Morning Star, Blackbeard’s Cruises, The BahamasOur lines were dropped about 3:15 p.m., and to my delight the crew announced we would make a twilight dive and a night dive before moving to our evening mooring. These guys were serious about getting our dives done, a theme that continued throughout the cruise even in circumstances that could have been used as excuses to skip dives.

After a short review and dive plan, Kyle was led by an instructor down to 40 feet on the twilight dive to run through his skills. His final open-water certification dive was completed on day two, and then we finally could enjoy dives together. Blackbeards website stated $15 for each referral dive, but the instructor charged double. I didnt contest the price since I didnt have the brochure in my hand, so I let the overcharge be part of his tip for the week. Once we were at sea, the crew told me they had no PADI forms or temporary certification cards, and that I would need to work with my dive shop back home. Trouble is, PADIs policy states that the dive operation doing the final certification dive is responsible for signing off the diver and sending in the application. Fortunately, Kyle eventually did receive his permanent PADI card after my dive shop agreed to submit the final paperwork and work it out with PADI. I think Blackbeards needs to get this right.

There are three sleeping compartments separated by bulkheads -- the main salon, forward section and the bow (crew quarters are aft). Each compartment has its own compact head with a marine toilet and sink. The heads are manually operated and a bit cranky, so the engineer was often unclogging and repairing them. Kyle and I shared berth number 3, upper and lower single bunks on the forward port side. I took the lower bunk since it was wider and no climbing was required, and a curtain created the illusion of a private cabin. I had a strip of floor about 18 inches wide next to my bunk in which I and Kyle had to maneuver to get dressed or undressed. Four brave souls brought their significant others along, and I cannot help but wonder if the ladies are still on speaking terms with the guys for having talked them into this cruise.

However, one couple did get engaged during the trip. On Thanksgiving Day, the groom-to-be gave the ring to a crewman, who dove to the bottom of the mooring line and attached the ring before any guests entered the water. Toward the end of the dive, the suitor carried his lady to the mooring line, retrieved the ring and proposed on bended knee on the sandy bottom. The answer was yes.

The drone of the generator could be heard in our compartment, but not loud enough to notice. There is a single cramped shower stall for 28 guests, but mercifully there were only 16 of us. I had unlimited warm salt water to soap and scrub with, then 30 seconds (by honor system) of warm fresh water to rinse off with. The Morning Star was kept clean enough for an older, well-worn boat.
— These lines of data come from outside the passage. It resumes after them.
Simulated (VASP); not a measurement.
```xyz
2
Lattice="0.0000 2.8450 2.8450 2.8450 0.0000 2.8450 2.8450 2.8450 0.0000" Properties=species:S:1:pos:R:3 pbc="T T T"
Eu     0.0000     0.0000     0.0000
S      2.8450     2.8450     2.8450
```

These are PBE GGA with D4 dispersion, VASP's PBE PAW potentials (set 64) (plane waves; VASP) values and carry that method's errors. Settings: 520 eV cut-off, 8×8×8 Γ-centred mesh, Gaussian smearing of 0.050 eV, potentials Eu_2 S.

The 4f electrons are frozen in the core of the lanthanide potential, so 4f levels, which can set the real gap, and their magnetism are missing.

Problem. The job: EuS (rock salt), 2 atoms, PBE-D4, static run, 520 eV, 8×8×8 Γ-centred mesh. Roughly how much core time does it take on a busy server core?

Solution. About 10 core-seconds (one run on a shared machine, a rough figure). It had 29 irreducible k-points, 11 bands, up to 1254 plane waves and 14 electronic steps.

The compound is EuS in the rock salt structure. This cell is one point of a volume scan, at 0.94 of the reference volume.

Our capable skipper, Grayson Miller, did a masterful job of getting us to three or four dive sites per day. Cold gale-force winds for the last three days of the trip forced him to hug the lee shore of Grand Bahama Island but because it has more than 60 interesting dive sites, Miller made sure we ranged from one end of the island to the other. The boat was unable to make the customary trips to Bimini or the Berry Islands, but no one complained -- we had 18 available dives in five full diving days, plus two dives on our first day. Even when a weld gave out on the generator bracket causing a run back to base for repairs, no dives were lost.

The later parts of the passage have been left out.